Belchen 3 is a 300 km event in the southern Black Forest of Germany. Having completed several gran fondos and longer sportives in recent years, the idea of breaking the 300 km barrier started to take shape. It's not exactly a bucket list item, but still a challenge I’m eager to tackle.
After exploring the event calendar on this site, I decided on the Belchen 3. Starting from Münstertal in the Black Forest, the route passes through Switzerland and France, in addition to Germany. Each country features a climb: the Belchen, the Bölchen, and the Grand Ballon.
The day before the event, I pick up my start documents from the local sports hall in Münstertal in the evening. Along with my race number, I also receive a GPS tracker, allowing my supporters to follow
Sunday morning at 3:45 AM, the alarm rings. With the start scheduled for 4:30, there's no time to waste. I quickly gear up, have a light breakfast with strong coffee, and by 4:10, I’m on my bike with my rain jacket on. As predicted, it's raining, though not too heavily at this early hour. I cycle for 10 minutes to the starting point at the local sports hall in Münstertal. By the time I arrive, most participants are already there. I drop off my bag with extra gear in one of the two support cars, and five minutes later, we set off as a group. The route immediately begins with a gentle uphill towards the first climb, so I warm up quickly. It continues to drizzle, but with temperatures around 12°C and a mild wind, it's manageable.
After about 15 minutes, the climb to the Belchen, the second highest mountain in the Black Forest, begins. The gradient isn’t too steep, ranging between 5% and 8%. Hands firmly on the handlebars, I settle into a steady pace. Everyone climbs at their own rhythm. I find myself somewhere in the middle of the group and can see a long line of lights ahead of me.
After about an hour, I reach the summit, where the first supply station offers hot coffee, tea, cookies, water, and sports drinks. At over 1,400 meters in altitude, the wind is fierce, so I decide not to linger too long. I spot a group of Swiss riders preparing to leave and join them for the descent. Unfortunately, the rain has intensified, making the descent chilly. Halfway down, I notice my hands and feet are getting cold. Just as we approach the bottom, the rain really starts to pour. To stay warm, we decide to pick up the pace on the flat section leading to the Swiss border.
Photo: It clears up.
After about half an hour, the rain eases, and we slow down, mindful that we still have over 250 km to go. Daylight breaks, and under a cloudy yet almost dry sky, we cross the border at Rheinfelden, heading towards the second climb of the day: the Bölchen. At the 90 km mark, we begin the ascent, which is about 8 km long. The first half is manageable, but the challenge comes in the final 3 km, where the gradient often exceeds 10%. At the top, I take a short break.
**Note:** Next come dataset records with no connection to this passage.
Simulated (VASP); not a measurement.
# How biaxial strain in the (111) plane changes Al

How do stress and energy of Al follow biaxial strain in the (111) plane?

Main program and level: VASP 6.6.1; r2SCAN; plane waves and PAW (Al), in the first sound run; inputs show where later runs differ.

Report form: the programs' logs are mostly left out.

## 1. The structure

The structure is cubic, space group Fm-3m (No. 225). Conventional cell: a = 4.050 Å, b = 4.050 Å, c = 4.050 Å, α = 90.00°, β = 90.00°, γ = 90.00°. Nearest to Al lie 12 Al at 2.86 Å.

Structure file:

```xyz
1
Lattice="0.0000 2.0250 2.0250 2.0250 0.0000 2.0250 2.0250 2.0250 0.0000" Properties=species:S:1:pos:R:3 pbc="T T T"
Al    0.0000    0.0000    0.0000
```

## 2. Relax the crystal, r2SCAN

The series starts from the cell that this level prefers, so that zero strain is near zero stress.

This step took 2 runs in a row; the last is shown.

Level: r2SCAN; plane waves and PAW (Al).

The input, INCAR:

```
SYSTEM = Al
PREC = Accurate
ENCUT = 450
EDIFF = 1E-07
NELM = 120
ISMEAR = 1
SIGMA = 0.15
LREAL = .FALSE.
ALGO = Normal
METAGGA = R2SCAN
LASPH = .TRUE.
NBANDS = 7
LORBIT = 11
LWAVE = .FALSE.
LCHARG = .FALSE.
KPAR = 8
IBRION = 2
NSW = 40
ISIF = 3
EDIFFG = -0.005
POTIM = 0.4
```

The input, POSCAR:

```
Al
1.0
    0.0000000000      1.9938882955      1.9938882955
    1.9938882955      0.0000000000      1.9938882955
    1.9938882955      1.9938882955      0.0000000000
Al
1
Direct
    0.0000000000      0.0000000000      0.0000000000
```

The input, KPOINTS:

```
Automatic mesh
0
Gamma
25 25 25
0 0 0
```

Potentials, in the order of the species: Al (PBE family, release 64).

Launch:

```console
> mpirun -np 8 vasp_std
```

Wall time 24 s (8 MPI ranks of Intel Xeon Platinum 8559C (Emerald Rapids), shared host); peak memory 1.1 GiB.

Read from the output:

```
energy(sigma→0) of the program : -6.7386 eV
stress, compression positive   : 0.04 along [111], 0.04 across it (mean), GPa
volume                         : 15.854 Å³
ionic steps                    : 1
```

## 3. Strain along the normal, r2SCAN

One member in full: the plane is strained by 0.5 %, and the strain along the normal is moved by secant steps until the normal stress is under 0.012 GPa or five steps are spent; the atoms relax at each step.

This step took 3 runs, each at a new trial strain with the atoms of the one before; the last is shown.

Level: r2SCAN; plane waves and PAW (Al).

During the climb, the group disperses, so after a few minutes, I decide to descend and rejoin at the next supply station. Following a swift descent, I continue through rolling terrain. My Garmin soon indicates that I’ve covered over 110 km, and I start to suspect I might have missed the supply station. Since my water bottles are still fairly full and I have enough bars and gels, I decide to keep going.
Photo: Fine feed stations.
After about an hour, I catch up to a couple and decide to join them. They, too, seem to have missed the feed station, but with the next one only 20 km away, it's no big deal. The sky is clearing, and the sun even makes an appearance from time to time. Perfect. The three of us ride on toward Basel.
Photo: Crossing the Rhine in Basel.
According to the route, the feed station should be at the 148 km mark. It turns out to be slightly off the main path, but we don’t miss it. By now, the weather has completely turned, and under a glorious morning sun, we refuel. After about 20 minutes, we continue on towards Basel. The route leads directly through the city, but thanks to its largely car-free center, it’s a smooth ride. We pause in the center to take a picture by the Rhine, then press on toward the French border.
After crossing the border, we head towards the Grand Ballon. It’s a scenic 70 km ride through rolling countryside on quiet roads—simply beautiful. Upon arriving in Moosh, we stop at the fourth and penultimate feed station. From there, we begin the climb to the summit of the Grand Ballon via the village of Geishouse. The road was resurfaced and made car-free this spring, which makes the ride more peaceful but no less challenging. On the steeper sections, I find myself grinding up the incline. After more than an hour of climbing, I turn onto the main road and catch sight of the summit. A kilometer later, I reach the top and the final feed station of the day. This stop is also well-stocked with melon, cakes, water, sports drinks, and more. By now, we’ve covered 240 km, so we take a well-deserved half-hour rest before tackling the last 60 km back to Münstertal. With temperatures around 20°C and little wind at the summit, the break is a welcome relief.
A little before 5:00 PM, we get back on our bikes and start the descent towards Soultz. The first part follows the main road, but soon we turn onto a smaller, quieter road through the forest, which is very beautiful. After that, it's a flat ride towards the German border. Passing through Meyenheim, we cross the Rhine again at the Fessenheim hydroelectric power station, with another 20 km to the finish. The final stretch isn't easy; the wind is coming at us diagonally, so we have to work hard. We take turns leading, and just before 7:00 PM, we cross the finish line—tired but satisfied. What a great day!
If you're planning to participate in a 300 km event, there are plenty of options to choose from. As for the Belchen 3: despite its smaller scale, this event is excellent. The route is beautiful, the feed stations are well-organized, and the crew is enthusiastic. I found the option to provide an extra bag for gear very convenient. The shorter travel distance—Münstertal is about 700 km from Utrecht—is also a plus. One point of improvement for the organizers would be the placement of some supply stations. They aren't always in the most intuitive locations, so you might miss them. Despite that, I can absolutely recommend this event.